Tagged as: Breaking up, Dating, Family<< Previous question   Next question >>
Question - (20 March 2009) 6 Answers - (Newest, 21 March 2009)
A female United Kingdom age 30-35, *adyofdoom writes:

My partner of two years broke up with me because he got addicted to his computer game, his computer in general his world was the game. His friend got him totally addicted to it as soon after we spent a night at his friends house in North wales.

I bought him the game thinking no harm would come to our relationship because he was working etc and we were hardly at home. Our relationship was very strong, we spoke about marriage, children and settling down in general, we were true love, soul mates and best friends. I was even pregnant with his child last year.

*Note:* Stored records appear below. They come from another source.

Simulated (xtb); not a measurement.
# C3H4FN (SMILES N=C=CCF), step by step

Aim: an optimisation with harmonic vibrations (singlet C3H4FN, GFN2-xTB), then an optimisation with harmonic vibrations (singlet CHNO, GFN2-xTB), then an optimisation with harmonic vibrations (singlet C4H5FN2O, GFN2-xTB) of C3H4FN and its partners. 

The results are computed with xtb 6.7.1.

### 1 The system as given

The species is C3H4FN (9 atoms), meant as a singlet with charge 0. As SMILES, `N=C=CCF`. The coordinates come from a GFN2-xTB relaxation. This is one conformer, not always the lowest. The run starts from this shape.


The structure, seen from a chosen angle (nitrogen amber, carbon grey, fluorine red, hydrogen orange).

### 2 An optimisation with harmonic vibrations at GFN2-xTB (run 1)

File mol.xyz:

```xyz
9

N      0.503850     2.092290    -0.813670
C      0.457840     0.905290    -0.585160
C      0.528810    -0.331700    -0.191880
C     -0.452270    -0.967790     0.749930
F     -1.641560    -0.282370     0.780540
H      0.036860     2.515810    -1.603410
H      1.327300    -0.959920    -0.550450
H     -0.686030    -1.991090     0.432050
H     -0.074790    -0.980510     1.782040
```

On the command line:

But when he lost his job his addiction got bad, he use to be on the computer from 8am to 9pm and he hardly spoken to me or gave me any attention but he allways say he loved me etc bt every time we had any moments together his best friend would always call and talk about their computer game non stop. Unlucky his best friend didnt like me because he use to have thing for me, so he has always wanted to break us up.

He did a runner and lied to my whole family especially me, he went back to his home in crewe just to play his computer game in quiet. By the time he had got home I was banned from talking to him. He broke up with me because apparently he didnt feel anything for me but I wander if its true I hope soon he realizes what he's lost. I really want something good to happen through this moment of time as we do belong together.

After everything, do you think there's any change of him changing, ingoring his best friend? I really want him back so much, because I know he loves me.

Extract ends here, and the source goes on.